Journal of Non-lethal Combatives, Aug 2004


Judo in the Strategic Air Command

Submitted by Grady Overstreet

Copyright © EJMAS 2004. All rights reserved.

Editor's introduction: The following information comes from a pamphlet given to participants and spectators at the Fifteenth Air Force Judo Tournament, held at Fairchild Air Force Base, near Spokane, Washington, on March 22-23, 1962. Besides Grady Overstreet, tournament participants included the future movie star Chuck Norris, then Airman First Class (E-4) Carlos Norris, 2-kyu, of March Air Force Base, California.

Acronyms in the following document include SAC (Strategic Air Command, which was responsible for manned bombers), AFB (Air Force Base), ARDC (Air Research and Development Command, which was responsible for the Air Force missile program), A2C (Airman Second Class, E-3), SSgt (Staff Sergeant, E-5), and AAU (Amateur Athletic Union). In Japanese, a Yudanshakai is an organization of graded members, in this case, judo players, and the SAC-ARDC Yudanshakai mentioned below is the ancestor of today's US Judo Association.

Judo has been an important part of the SAC ground-training program since 1951 when a course in "combative measures" was introduced, including such skills as judo, wrestling, and police fighting. There was multiple purpose behind this innovation: general physical fitness; mental conditioning; preparedness for hand-to-hand combat.

There is more than one important connection between combative measures and interest in this type of training. At any moment during wartime, a SAC crew member might be forced to bail out over enemy territory and find an attacker on the ground below. Armed with a knowledge of the best combative techniques, today's SAC airmen will have a better chance of survival and escape.

During the SAC course in combative measures, the airman gains a variety of skills in such combative arts as judo, wrestling, and police fighting. He knows which of these techniques will be the most effective in any given situation, and he has the will to fight when he can see that his chances are good.

But concern for crew proficiency in self-defense is not SAC's sole reason for stressing combative training. Combined with a preliminary physical conditioning course, the specialized program in combative measures is designed to bring into play every muscle of the individual's body, keeping him in top condition for the many demands that flying SAC's giant aircraft impose.
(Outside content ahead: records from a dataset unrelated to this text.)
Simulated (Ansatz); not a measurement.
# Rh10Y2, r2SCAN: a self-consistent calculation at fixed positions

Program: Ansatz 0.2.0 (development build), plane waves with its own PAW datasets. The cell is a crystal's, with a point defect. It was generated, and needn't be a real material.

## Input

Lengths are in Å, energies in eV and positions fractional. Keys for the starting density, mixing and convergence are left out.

Regulations require each SAC combat crew to complete both the "physical conditioning" and "combative measures" phase of SAC's ground training program. Once both phases of the program have been successfully completed, the crew members are still required to keep in top shape by participating in controlled sports three hours weekly. They are also encouraged to take part in "Sport Judo", which is an activity sponsored by Recreation Services at each SAC base.

In 1950 a model physical conditioning unit set up at Offutt Air Force Base proved so successful that SAC Commander in Chief, General Thomas S. Power, and Air Force Chief of Staff, General Curtis E. LeMay, directed that similar units be set up at other bases. Unable to find enough qualified civilian teachers, SAC developed its own, sending a group of carefully selected airmen for intensive study at Tokyo's Kodokan Judo Institute, capital of the judo world.

In 1955 the SAC-ARDC Yudanshakai was officially sanctioned by the Kodokan and inaugurated at Offutt Air Force Base, with Prof. Sumiyuki Kotani and Tadao Otaki, both of Kodokan, present. SAC-ARDC has sent strong competitors to the 1955, 1956, and 1957 National AAU Tournaments. In 1957 they won the Five-Man Team Event. The Grand Champion of the same year was a SAC non-commissioned officer.

In 1958 SAC again won the National AAU Championships along with the individual National Grand Champion award. The SAC team was later chosen to represent the US in the world championships in Tokyo where it garnered fifth place laurels.

In 1959 SAC won the first annual US Air Force World-Wide Judo Championships, placing 11 men on the 12 man all Air Force team.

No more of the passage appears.